You might think the time when your last child leaves home is far off into the future, and you’re probably right. But don’t fall into the trap of thinking that it’s so far off you don’t need to think about it because you do. It’s a bittersweet moment because while your kids are leaving to become truly independent, it gives you back the freedom that you haven’t had since before you were parents. An empty home does take a little getting used to, but you shouldn’t dismiss the possibilities and new options it brings.
Time To Retire?
It could be, because one of the reasons why you can’t retire earlier is the expense children bring. Once they leave the nest, their finances are no longer your concern or perhaps, more importantly, your responsibility. You might give them a little nudge through the college years but by this point they really should be standing on their own two feet. They won’t be the constant drain on the bank account that they have been for quite some time now.
So, you might want to check your savings. It’s possible that you have more than enough in the accounts to retire quite comfortably without a second thought to the fixed income that you used to rely on.
If you’re not in a position where you can retire just yet, it may be worth thinking about freeing up some capital, so it is a possibility. There’s one simple way to do this.
Move To A Smaller Home
If you want to free up capital, you should think about moving out of your family home and instead buying a smaller one. Essentially, you should be looking for your retirement cottage and rather than having four rooms, it’s probably only going to have two. You might also consider looking for a bungalow because remember, you’re not getting any younger. While you can climb those stairs with no issues right now as you age, you might find it feels like climbing a mountain.
It is best to handle a home move when you’ve only just gone past middle age anyway. Home moves can be stressful with lots of different bills to consider and challenges to conquer. There’s conveyancing fees, estate agent costs and removal teams that need to be paid. If you get this over with before you retire, you can save yourself from a lot of the stress.

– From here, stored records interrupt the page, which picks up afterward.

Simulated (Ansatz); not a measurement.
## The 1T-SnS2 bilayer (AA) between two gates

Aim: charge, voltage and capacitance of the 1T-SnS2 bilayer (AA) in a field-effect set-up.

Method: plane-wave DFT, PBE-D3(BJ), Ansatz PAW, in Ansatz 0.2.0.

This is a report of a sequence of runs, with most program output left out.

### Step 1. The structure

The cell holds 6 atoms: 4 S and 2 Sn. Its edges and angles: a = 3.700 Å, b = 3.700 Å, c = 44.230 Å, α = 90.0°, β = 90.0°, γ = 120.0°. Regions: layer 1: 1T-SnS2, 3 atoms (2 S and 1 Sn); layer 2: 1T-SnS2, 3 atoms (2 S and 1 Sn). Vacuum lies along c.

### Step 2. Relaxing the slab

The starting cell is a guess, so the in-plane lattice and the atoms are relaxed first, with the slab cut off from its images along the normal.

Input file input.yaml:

Let’s say that when your kid moves out, you are ready to retire and move to a small home. Immediately, you are saying goodbye to your fixed income, and this is going to free up a lot of your time. However, it’s also going to put pressure and constraints on your finances. If you have big ideas for your retirement, you probably don’t want that. The answer would be to set yourself up with a passive income in the form of investments.
There are lots of passive investments that you can test the water with, but many people choose to invest in property. If you want to invest in property, you should get in contact with a specialist financial advisor. They should be able to help you decide what property to invest in and guarantee that you don’t suffer a loss.
There are two types of property investment. You buy to sell or you can buy to let. A common misconception is thinking that if you buy to let it’s not a passive income. That can be true, but you can also invest in the services of a professional real estate manager. At that point, a lot of the issues of being a landlord are taken off your hand and handled by someone else. As such, it can still be a passive income in every sense of the world. In fact, many people buy a smaller apartment, let it out, giving them just enough of a profit to allow them to have the good life through retirement.
It is worth mentioning that while the kids have moved out, that may not be the end of the support you provide to them, both financially and personally. This generation is going to have a lot of challenges from buying their first home to finding a job that pays enough to survive independently. As such, it is worth making sure that you have enough cash in your accounts to help them out if they need it. If you do this, you can make sure that your kids never end up in a dangerous financial situation.